Tom Murphy on the future of PR, “Mastering the omnichannel approach is going to become more and more critical.”
While Tom has already witnessed major change with regards to corporate responsibility, crisis culture and technology throughout his career, he believes that our industry is at a key point in its evolution.
Thinking about the future of PR, what were the great moments that you look back on which drove change in the industry, and your career?
“The emergence of digital changed my career. When I left college I didn’t know what I wanted to do, but I knew I didn’t want to work in PR, and I knew I didn’t want to do anything with computers. They were the things I wanted to avoid, yet I’ve spent my whole career doing comms for computer companies. I try and avoid giving career advice.
“The emergence of digital technologies opened up huge opportunities for my career. I spent a lot of my earlier working life doing media relations and comms across the US and Europe while being based in Dublin, completely remote. You have to travel to build those relationships, but digital enabled a whole new opportunity for me that I never would have had in a non-digital world. It not only opened doors, but changed how we communicate. That’s key.
“There’s been an explosion of audiences that we deal with. I think professionally I’ve had to garner a whole set of new experiences. Internal communications, for example, was probably one of the less interesting areas of communications historically, but now it is absolutely critical to business success. Comms people have had to take on a whole new set of skills and perspectives to reach a broader, more nuanced set of audiences that we would not have had the ability to reach previously. That’s changed my working life. It’s not just about media relations; it’s about internal comms, analysts, influencers, customers, suppliers. It’s a much broader, more interesting world than it was in the past.”
How will the comms industry change in the next five years?
“I think the change has started – mastering the omnichannel approach is going to become more and more critical. The comms professionals that will be most successful will be the ones who know and understand how to weave these different elements from paid to shared, owned and earned media and audiences together to drive the right business outcome. I think it’s a journey, and we’re not there yet. Earned channels are really well understood, but our understanding of paid, owned and shared really varies between organisations.
“Understanding and thinking left to right on those different levers and how we invest in them is going to be critical. It’s going to take time, and it won’t happen overnight. It’s going to solidify and grow over the next five years.

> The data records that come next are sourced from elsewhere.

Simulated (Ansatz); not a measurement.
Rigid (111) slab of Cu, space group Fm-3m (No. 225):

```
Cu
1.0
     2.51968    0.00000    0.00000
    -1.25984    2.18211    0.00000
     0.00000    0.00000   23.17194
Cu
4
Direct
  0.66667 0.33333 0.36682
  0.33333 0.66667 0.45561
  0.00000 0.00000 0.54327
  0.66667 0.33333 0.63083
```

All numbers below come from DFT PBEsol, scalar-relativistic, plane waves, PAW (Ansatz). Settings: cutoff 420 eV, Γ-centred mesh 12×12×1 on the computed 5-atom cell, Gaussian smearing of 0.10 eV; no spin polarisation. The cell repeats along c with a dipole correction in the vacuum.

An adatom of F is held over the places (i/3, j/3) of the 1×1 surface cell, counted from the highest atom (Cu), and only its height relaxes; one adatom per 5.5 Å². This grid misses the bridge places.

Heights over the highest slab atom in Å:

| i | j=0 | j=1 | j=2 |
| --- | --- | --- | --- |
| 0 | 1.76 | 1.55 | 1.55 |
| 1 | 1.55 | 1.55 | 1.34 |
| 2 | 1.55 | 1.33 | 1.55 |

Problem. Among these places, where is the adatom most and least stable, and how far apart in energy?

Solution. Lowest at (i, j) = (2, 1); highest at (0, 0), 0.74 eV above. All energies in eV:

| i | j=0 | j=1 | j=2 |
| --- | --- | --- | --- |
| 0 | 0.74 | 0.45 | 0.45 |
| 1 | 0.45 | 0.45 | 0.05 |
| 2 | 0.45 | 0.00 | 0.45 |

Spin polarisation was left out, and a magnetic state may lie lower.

“The other thing is the audience. Getting better at understanding our different audiences and how they intersect is very important. The simple way of thinking about that is our internal and external audiences – how will we communicate and engage with them, and where’s the crossover? There are other big changes coming, such as the mainstream emergence of AI and improved insights and analytics. Technology will evolve and drive these forward. But the business-critical change will be mastering the fully integrated approach.”